Euronews: Slim Picking at KPN
In today's EMEA roundup: Latin American giant eyes $4.2B Dutch opportunity; Nokia responds to class action; India brings Telenor's Q1 down
KPN Telecom NV (NYSE: KPN), Nokia Corp. (NYSE: NOK) and Telenor Group (Nasdaq: TELN) help get the Euronews desk back to work in today's trawl of the EMEA headlines.
América Móvil S.A. de C.V. , the Latin American giant controlled by Carlos "The World's Richest Man" Slim, is hoping to increase its current 4.8 percent stake in Dutch incumbent KPN to something approaching 28 percent in a deal valued at US$4.2 billion, reports Reuters. (See KPN Lowers 2012 Profit Outlook and Not So Slim.)
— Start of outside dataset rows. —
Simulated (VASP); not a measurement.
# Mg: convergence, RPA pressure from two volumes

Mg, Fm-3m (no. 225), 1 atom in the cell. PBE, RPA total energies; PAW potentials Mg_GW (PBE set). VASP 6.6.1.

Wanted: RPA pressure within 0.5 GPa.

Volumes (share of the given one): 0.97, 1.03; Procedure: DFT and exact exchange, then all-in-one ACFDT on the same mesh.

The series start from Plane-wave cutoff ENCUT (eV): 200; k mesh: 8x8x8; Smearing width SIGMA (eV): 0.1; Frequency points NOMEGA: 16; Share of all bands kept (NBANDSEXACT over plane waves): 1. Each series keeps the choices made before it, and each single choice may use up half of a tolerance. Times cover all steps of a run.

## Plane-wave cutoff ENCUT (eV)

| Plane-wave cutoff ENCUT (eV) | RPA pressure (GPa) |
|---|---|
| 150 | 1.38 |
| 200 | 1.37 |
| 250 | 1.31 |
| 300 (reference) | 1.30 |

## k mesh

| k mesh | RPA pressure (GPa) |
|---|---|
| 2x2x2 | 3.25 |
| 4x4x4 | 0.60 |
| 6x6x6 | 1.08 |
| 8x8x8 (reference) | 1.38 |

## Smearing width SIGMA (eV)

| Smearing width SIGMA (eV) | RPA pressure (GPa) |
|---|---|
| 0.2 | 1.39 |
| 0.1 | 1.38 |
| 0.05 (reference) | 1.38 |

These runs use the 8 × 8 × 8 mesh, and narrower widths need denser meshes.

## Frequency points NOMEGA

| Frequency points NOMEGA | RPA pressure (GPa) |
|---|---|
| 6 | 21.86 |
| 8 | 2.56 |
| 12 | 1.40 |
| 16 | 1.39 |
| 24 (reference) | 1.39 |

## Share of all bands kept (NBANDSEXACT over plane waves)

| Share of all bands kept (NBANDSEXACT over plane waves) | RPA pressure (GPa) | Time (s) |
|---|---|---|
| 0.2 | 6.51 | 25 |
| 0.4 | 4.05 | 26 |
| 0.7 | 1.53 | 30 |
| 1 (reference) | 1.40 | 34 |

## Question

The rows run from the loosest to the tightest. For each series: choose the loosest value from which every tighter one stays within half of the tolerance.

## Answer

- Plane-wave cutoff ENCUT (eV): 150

Nokia has issued a tight-lipped response to the class action that was launched last week by some of its shareholders in the U.S., who claimed that the potential benefits of introducing Windows-based smartphones had been vastly overstated by the Finnish company. Nokia's statement says: "Nokia is reviewing the allegations contained in the complaint and believes that they are without merit." Game on. (See Lumia Software Bug Dims Nokia's US Hopes and Nokia Kills Symbian in the States.)
Nordic operator Telenor recorded a net first-quarter loss of 390 million Norwegian kroner ($67 million) following the write-off of its Indian unit, Uninor , which had its licenses cancelled in the aftermath of India's 2G spectrum auction scandal. (See Telenor Loses NOK 390M in Q1, Telenor Writes Down India Assets, IndiaWatch: Unitech Seeks $150 MN To Sell JV Stake and India's Regulator Wants 2G Licenses Revoked.)
Many top executives at BT Group plc (NYSE: BT; London: BTA) are preparing for a juicy payout later this month, as an incentive scheme introduced in 2009 bears fruit, reports the Daily Telegraph. The bonus pot is worth around £90 million ($145 million), according to the newspaper. (See Euronews: Sales Down, Profits Up at BT .)
First-quarter net income at Middle East operator Zain Group inched up 2 percent year-on-year to reach KWD 70.9 million ($255.1 million). However, the company warns that the political instability in Sudan and South Sudan will hamper its growth in the region during the rest of the year. (See Zain Posts KWD 71M Profit in Q1.)